Prakash Jha’s made a pretty huge impact in his last three films alone, on the Indian Film Industry. Films that revolve around actual social issues, have been made with a large effort to portray the realism in India, something majority of Indian films lack, as is the stereotype, which is true. After films about corruption in small states police department (GANGAJAAL), how kidnapping has become a business in other states of India (APAHARAN), Jha returns after 5 years with one movie that focuses on a larger general issue of Indian politics in the aptly named RAJNEETI (“Politics”).
A hugely layered film with various nuances that boggle the mind and every scene ends up as a revelation to the overall direction of the story. The story itself is really simple and one that happens all over the world. A political party is headed by a family consisting of two brothers, their sons, and other extended members. After a tragic accidental stroke of the eldest brother—who also happens to be party leader—the rest of the family members are left vying for power. This kick starts an epic battle for the leadership of the party with the ultimate reward of becoming Chief Minister of India. Amidst the scramble, there is the youngest son, who has no interest in politics, but enters the arena after direct attacks on his family.
Each of the big named actors utilized in the film have been done so with utter perfection. From bit parts to the lead, each role served its purpose in the screenplay and was performed amazingly by the actors. Arjun Rampal was impeccable as a morally ambiguous politician who was loyal to his family despite his character flaws. Nana Patekar, the most seasoned actor among them all, never stole the spotlight and complimented the rest of the cast in the role of a well wisher and caretaker of the family. Manoj Bajpai as the eldest cousin with a huge inferiority complex, constantly trying to gain power by any means, including ‘eliminating’ the competition, made you hate him, with a passion. And in arguably the best performance of his career, Ranbir Kapoor most definitely delivers in his role of a reluctant son and brother that dives into the dirty politics of the country, in an attempt to avenge his family honor.
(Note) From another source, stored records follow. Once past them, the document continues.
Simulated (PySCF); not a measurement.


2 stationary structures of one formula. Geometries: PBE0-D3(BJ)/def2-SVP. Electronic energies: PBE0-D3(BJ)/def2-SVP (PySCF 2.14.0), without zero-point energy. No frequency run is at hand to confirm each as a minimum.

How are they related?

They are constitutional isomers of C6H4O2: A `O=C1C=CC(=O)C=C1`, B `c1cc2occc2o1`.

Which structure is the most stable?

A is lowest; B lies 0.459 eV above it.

RAJNEETI would’ve been perfect, if not for one glaring abnormality that ends up taking away from the entire film.
The film begins with the relationship of the daughter of a politician with an older man, which results in the birth of an illegitimate son. To save face, the son is given up, to be found and raised by a family in the village. This is Ajay Devgan’s character, who ends up embroiled in the fight between family members for power, (not knowing that they are all actually his own blood relatives) acting as a lower ranked politician aiding Bajpai’s character. So the first born is helping the bad guy go against his own family… without even realizing the truth. So far this is making for great drama no? I thought so too.
However, through out the entire film, Devgan’s character is shown as a side character that is just there, involved and witnessing and at times participating in the dirty politics of this family. However, there is never a culmination of the fact that his character is related to them. The entire subplot of him being the illegitimate older son of the family plays no part whatsoever in the over-all story… AT ALL. There is the revelation, a crying mother who requests him to join his ‘true’ family, which he obviously rejects stating his loyalty lies with people who were there for him… and that’s it! The whole secret being revealed doesn’t affect the characters’ actions at all; it didn’t contribute in any way to the end result of the plot… nothing. It seems almost as if there were additional scenes and plot points to be considered, but were all edited out or scraped in the final cut. I wish Indian Films had ‘Directors’ Cut’ releases in DVD, however they don’t, so we’ll never get that answered.
End of the Spoilerama segment of this review.
Other than that (huge) oversight, the film itself was thoroughly enjoyable, extremely complicated and awesomely layered to keep you at the edge of your seats. Yes, I realize that’s a cliché, but I feel secure in using clichés for films that actually deliver that level of excitement. The performances and realism portrayed are unparalleled to the usual popcorn, candy floss entertainment that the Indian Industry is known for worldwide.